Really, Catalogs Matter

This week I learned that XML Catalogs are very important.

This started when I updated Marc Lyanage’s PHP binary for Mac OS X on my development machine.

Pages went from taking miliseconds to over a minute to render. To say I was puzzled would be an understatement. I rolled back to an earlier version.

Looking for Clues

Some initial testing on another machine determined that the slowdown was in the DOMXML extensions to PHP. The extension exposes the Gnome XML and XSLT libraries as functions and objects to PHP.

After searching Google, php.net, and xmlsoft.com, I sent an email to Christian Stocker in Zurich. Christian works on the DOMXML extensions, and he might know of a bug.

I had gotten it in my head that the problem lay in nesting XInclude statements. XInclude is a specification for including one XML document inside another. We use XInclude to keep content for one of our sites isolated to a well-formed, valid XHTML document that can be edited in BBEdit.

A section of the intranet is described as an Atom feed, and each article’s contents included into the feed. The Atom feed is included in an envelope document that contains the rest of the XML needed to render any page in the section.

I had jumped on the conclusion that somehow LibXML2 had changed and it had become inefficent at resolving nested XIncludes.

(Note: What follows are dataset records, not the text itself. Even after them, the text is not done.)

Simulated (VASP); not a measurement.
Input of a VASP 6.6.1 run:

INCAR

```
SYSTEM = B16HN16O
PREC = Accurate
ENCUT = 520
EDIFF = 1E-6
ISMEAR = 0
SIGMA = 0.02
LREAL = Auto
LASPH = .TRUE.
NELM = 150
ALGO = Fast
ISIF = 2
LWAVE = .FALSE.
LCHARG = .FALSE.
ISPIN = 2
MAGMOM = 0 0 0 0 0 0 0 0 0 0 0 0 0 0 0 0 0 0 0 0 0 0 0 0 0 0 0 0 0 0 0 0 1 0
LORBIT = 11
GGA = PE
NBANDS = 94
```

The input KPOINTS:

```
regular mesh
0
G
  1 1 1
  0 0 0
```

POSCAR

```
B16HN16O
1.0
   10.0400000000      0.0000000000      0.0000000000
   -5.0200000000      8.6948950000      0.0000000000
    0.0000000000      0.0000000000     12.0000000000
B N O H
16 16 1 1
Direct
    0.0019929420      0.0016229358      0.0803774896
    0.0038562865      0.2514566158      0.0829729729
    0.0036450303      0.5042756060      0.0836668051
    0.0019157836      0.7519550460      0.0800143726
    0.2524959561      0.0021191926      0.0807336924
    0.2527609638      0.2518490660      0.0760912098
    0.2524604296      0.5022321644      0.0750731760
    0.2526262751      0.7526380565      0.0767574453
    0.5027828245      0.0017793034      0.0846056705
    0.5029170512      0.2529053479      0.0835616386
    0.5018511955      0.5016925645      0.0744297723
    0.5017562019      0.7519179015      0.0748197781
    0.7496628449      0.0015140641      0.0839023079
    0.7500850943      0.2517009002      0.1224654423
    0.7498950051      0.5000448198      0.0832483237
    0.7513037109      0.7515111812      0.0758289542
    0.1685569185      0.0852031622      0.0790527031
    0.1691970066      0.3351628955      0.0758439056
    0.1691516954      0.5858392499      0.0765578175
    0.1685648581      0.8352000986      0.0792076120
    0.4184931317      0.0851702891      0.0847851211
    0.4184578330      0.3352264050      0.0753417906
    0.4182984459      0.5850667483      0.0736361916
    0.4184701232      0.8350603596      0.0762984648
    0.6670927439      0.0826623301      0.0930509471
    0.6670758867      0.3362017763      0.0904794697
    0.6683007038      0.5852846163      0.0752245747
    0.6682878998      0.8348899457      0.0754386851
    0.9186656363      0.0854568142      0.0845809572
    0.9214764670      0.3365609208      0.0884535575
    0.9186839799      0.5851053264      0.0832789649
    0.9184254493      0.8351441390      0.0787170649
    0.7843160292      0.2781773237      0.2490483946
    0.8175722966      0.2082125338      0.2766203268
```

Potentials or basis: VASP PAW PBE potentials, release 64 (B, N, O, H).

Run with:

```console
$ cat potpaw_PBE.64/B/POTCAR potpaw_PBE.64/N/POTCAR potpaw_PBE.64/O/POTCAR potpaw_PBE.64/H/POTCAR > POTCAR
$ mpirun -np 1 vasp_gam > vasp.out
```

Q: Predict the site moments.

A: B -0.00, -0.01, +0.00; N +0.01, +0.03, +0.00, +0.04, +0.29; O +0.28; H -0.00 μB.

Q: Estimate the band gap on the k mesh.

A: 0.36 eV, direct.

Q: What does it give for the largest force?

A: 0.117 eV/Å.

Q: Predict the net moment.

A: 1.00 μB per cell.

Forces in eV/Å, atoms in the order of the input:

Christian wrote back that there weren’t any issues he knew of, but asked me to send a test case.

The Wrong Test

I had devised the test case:

foo.xml:

<?xml version="1.0" encoding="utf-8"?>

<foo xmlns:xi="http://www.w3.org/2001/XInclude">

<xi:include href="bar.xml" />

</foo>

bar.xml

<?xml version="1.0" encoding="utf-8"?>

<bar xmlns:xi="http://www.w3.org/2001/XInclude">

<xi:include href="baz.xml" />

</bar>

baz.xml

<?xml version="1.0" encoding="utf-8"?>

<baz>Content!</baz>

When run with:

<?php

$dom = domxml_open_file ("foo.xml");

$start1=gettimeofday();

$dom->xinclude ();

$end1=gettimeofday();

$totaltime1 = (float)($end1['sec'] - $start1['sec'])

  + ((float)($end1['usec'] - $start1['usec'])/1000000);

echo "Time to handle includes: $totaltime1<br>";

echo $dom->dump_mem ();

?>

That should return:

<?xml version="1.0" encoding="utf-8"?>

<foo xmlns:xi="http://www.w3.org/2001/XInclude">

<bar xmlns:xi="http://www.w3.org/2001/XInclude">

<baz>Content!</baz>

</bar>

</foo>

Which it did, but faster than I expected. It timed at less than a second instead of over a minute.

I changed bar.xml to:

<?xml version="1.0" encoding="utf-8"?>

<bar xmlns:xi="http://www.w3.org/2001/XInclude">

<xi:include href="baz.html" />

</bar>

and baz.html was:

<?xml version="1.0"?>

<!DOCTYPE html PUBLIC "-//W3C//DTD XHTML 1.0 Strict//EN"

        "http://www.w3.org/TR/xhtml1/DTD/xhtml1-strict.dtd">

<html xmlns="http://www.w3.org/1999/xhtml">

<head>

	<title>Untitled</title>

</head>

<body>

<p>New document</p>

</body>

</html>

Which did take several seconds as I thought it would.

The Right Test

That’s where it dawned on me that XInclude between the version of the libraries PHP used, had started validating by default.

The XHTML DTD URL: http://www.w3.org/TR/xhtml1/DTD/xhtml1-strict.dtd is a busy place. Try loading it and see. And I bet that URL is loaded because a lot of people didn’t know their tool was calling over there every time it needed to load or validate something.

Commenting out the DTD declaration in baz.html and re-running the test brings back the earlier level of performance. However, I don’t want to comment out the DTD references in my documents.

Going to Catalogs

I wrote back to Christian asking if LibXML, as built for PHP, honored XML Catalog files.

With a catalog file, I can tell my validating processor to resolve any reference to “http://www.w3.org/TR/xhtml1/DTD/xhtml1-strict.dtd” as a local file. Catalogs can do more than that, but the local resolution of DTD files is important.

Christian replied that by default, LibXML looks for a catalog at /etc/xml/catalog. So I created a catalog there.

<?xml version="1.0"?>

<!DOCTYPE catalog PUBLIC "-//OASIS//DTD Entity Resolution XML Catalog V1.0//EN"

"http://www.oasis-open.org/committees/entity/release/1.0/catalog.dtd">

<catalog xmlns="urn:oasis:names:tc:entity:xmlns:xml:catalog">

   <public publicId="-//W3C//DTD XHTML 1.0 Transitional//EN"

       uri="file:///etc/xml/xhtml/DTD/xhtml1-transitional.dtd" />

</catalog>

I pointed “http://www.w3.org/TR/xhtml1/DTD/xhtml1-strict.dtd” to a local directory Apache could read from, put a copy of the DTD files there, and tried the tests again. Not as fast as without validation, but certainly faster since it didn’t have to go over the Internet to validate the included file.

So there you go, catalog files, really important. I suitably chastend now.

Thanks to Christian for getting me pointed in the right direction on this.

Update: The W3C would appreciate it if you stopped hitting their servers every time you parse a document.